BY MADUKA NWEKE
The Director General, Pension Commission (PenCom), Mrs. Chinelo Anohu-Amazu, has said that any effort geared towards increasing housing development through mortgage financing for the purpose of ameliorating housing deficit in the country will always receive the commission’s support.
Anohu-Amazu said during a public function in Lagos recently that housing deficit remains a major problem facing Africans, adding that in Nigeria, this cuts across all the states of the federation with many people living on the streets while most workers cannot afford decent homes.
The DG noted that some resorted to borrowing from banks at very high interest rate to build their homes only to lose these houses to banks for being unable to repay the loans with accumulated interests in full.
It is obvious that Nigerian workers, represented by the Nigeria Labour Congress (NLC), are in support of using pension funds to provide houses for them. They say this is the best way to deploy pension funds to benefit contributors directly.

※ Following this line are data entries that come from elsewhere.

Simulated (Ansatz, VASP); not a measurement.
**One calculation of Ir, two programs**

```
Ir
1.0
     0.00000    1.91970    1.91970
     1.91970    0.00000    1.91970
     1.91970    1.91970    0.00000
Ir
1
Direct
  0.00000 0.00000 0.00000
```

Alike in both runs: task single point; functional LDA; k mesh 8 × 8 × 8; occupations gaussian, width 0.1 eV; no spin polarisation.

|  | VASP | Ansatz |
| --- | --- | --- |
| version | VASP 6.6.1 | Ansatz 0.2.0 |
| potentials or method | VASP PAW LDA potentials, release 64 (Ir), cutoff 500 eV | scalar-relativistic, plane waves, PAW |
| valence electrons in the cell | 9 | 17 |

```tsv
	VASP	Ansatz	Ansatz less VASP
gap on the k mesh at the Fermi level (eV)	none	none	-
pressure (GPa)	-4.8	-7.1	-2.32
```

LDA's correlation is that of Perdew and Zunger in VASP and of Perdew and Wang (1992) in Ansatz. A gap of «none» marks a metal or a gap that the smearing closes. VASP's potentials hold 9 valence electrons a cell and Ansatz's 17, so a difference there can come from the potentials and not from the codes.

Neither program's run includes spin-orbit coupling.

She noted that instead of borrowing from banks at exorbitant rates, lending pension money to contributors could help in providing soft landing to the public who choose the contributory scheme as a way of saving money.
Underscoring the need for pension fund managers to channel pension asset to finance housing for workers, the Chief Executive Officer of the Kenyan Retirement Benefits Authority and Chairman of the International Organisation of Pension Supervisors (IOPS), Dr. Edward Odundo, observed that houses are expensive when mortgage institutions and other intermediaries build to sell to workers.
For this reason, Kenyan workers are allowed to borrow from their retirement savings to build houses at friendly interest rates, using accumulated savings as collateral.
To this end, it is being argued that pension stakeholders in Nigeria should make it possible for retirement savings account (RSA) holders to borrow from the scheme to meet specific infrastructure needs.
Odundo said that a contributor who has N10 million in his RSA and needs N5 million to build a house should be allowed to borrow from his accumulated savings instead of going to the bank to borrow N5 million to build a house at 30 per cent interest rate, or buy a house worth N5 million at N8 million from mortgage institutions.